UK lawmakers voted to delay a decision on Boris Johnson’s Brexit deal, adding yet another chapter to one of the most absurd tales in modern political history.
The vote came during an extraordinary Saturday sitting – the first since the 1982 Falklands War.
MP’s voted 322 to 306 in favor of an amendment put forward by Oliver Letwin. “The ayes have it”…
And so, Boris is now required by law to request a three-month extension to January 31.
That is, of course, unless Johnson simply decides to ignore the legislation, passed last month during a string of defeats for the incorrigible prime minister, for whom taking the UK out of the EU on October 31 is not just a priority, but a quixotic obsession.
“I will not negotiate a delay with the EU and neither does the law compel me to do so”, Johnson said.

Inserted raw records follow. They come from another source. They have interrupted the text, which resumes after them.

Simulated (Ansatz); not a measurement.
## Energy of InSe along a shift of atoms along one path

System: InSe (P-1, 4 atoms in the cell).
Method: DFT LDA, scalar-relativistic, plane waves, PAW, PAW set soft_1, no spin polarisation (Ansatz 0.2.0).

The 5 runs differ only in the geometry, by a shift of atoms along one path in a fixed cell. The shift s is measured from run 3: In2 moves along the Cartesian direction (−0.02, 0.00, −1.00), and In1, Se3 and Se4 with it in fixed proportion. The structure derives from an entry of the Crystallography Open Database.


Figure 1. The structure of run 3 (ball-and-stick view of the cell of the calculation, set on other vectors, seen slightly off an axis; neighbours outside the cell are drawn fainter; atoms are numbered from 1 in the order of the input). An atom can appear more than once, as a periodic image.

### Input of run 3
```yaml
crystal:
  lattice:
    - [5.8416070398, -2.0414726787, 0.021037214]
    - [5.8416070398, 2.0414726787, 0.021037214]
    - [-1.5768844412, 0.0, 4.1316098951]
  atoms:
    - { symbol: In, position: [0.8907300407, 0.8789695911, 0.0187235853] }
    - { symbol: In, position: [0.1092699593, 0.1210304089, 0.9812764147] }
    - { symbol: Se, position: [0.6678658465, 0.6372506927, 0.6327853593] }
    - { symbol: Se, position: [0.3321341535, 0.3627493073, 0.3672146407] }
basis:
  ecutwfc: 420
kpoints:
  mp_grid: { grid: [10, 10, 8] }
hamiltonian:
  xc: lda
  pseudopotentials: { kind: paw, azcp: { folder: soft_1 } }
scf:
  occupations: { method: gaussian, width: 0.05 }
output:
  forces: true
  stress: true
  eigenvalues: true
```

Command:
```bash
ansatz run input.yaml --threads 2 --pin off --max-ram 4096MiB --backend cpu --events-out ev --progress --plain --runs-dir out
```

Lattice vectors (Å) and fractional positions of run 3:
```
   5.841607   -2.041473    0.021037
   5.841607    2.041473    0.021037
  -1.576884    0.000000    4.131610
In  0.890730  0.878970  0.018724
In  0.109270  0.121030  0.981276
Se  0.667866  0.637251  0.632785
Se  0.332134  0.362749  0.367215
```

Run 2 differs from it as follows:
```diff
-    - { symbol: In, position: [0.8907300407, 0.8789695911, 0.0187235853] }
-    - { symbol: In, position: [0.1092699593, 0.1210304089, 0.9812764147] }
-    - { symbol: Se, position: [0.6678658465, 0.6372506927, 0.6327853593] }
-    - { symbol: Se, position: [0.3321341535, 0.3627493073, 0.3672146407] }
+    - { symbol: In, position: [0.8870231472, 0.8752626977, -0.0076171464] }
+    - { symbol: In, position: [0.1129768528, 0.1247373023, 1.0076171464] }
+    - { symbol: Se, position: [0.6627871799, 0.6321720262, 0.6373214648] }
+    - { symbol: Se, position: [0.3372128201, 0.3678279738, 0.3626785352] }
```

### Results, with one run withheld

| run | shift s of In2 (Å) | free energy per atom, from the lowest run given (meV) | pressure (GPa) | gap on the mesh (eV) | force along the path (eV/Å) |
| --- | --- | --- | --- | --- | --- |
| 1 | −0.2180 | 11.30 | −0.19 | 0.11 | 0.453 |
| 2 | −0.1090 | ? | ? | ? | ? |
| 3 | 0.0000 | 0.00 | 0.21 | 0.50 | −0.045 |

“I will tell our friends and colleagues in the EU exactly what I have told everyone else in the last 88 days that I have served as prime minister: that further delay would be bad for this country, bad for the European Union and bad for democracy”, he added, in a characteristically defiant rejoinder.
Saturday’s vote means a decision on Johnson’s deal will be delayed until Tuesday. And yet, according to the law passed last month, Boris is now required to ask Brussels for an extension.
He may attempt to ignore that requirement, but doing so would almost surely mean another date with the UK Supreme Court. Late last month, Johnson’s suspension of Parliament was deemed illegal.
It’s unclear what the EU would do in the event Boris does eventually fold and seek the three month extension as mandated. “This deal or no deal” has proven to be a hollow threat on both sides throughout this three-year farce.
Conceivably, Johnson can still get his deal across the finish line by the end of the month. “The question [Tuesday] will be, as it was on Saturday morning, whether Johnson has the votes to push [the deal] through”, Bloomberg writes, adding that on Saturday, “Conservative MPs, both current and almost all those he expelled last month, [said] they’d vote with him, as well as a small number of Labour MPs”.
Boris will need to hold that loose coalition together. If anything goes wrong, the UK could crash out of the EU without a deal in less than two weeks.
“My aim is to ensure that Boris’s deal succeeds”, the above-mentioned Letwin said Saturday, while explaining his amendment. “[I just] want an insurance policy which prevents the UK from crashing out on 31 October by mistake if something goes wrong during the passage of the implementing legislation”.
Fortunately, Johnson knows how to extricate himself from tight spots. “The madder Hulk gets, the stronger Hulk gets”, Boris said in an interview with The Mail last month, while elaborating on his strategy to negotiate with the EU.
“[Bruce] Banner might be bound in manacles, but when provoked he would explode out of them”, a completely serious Boris went on to say.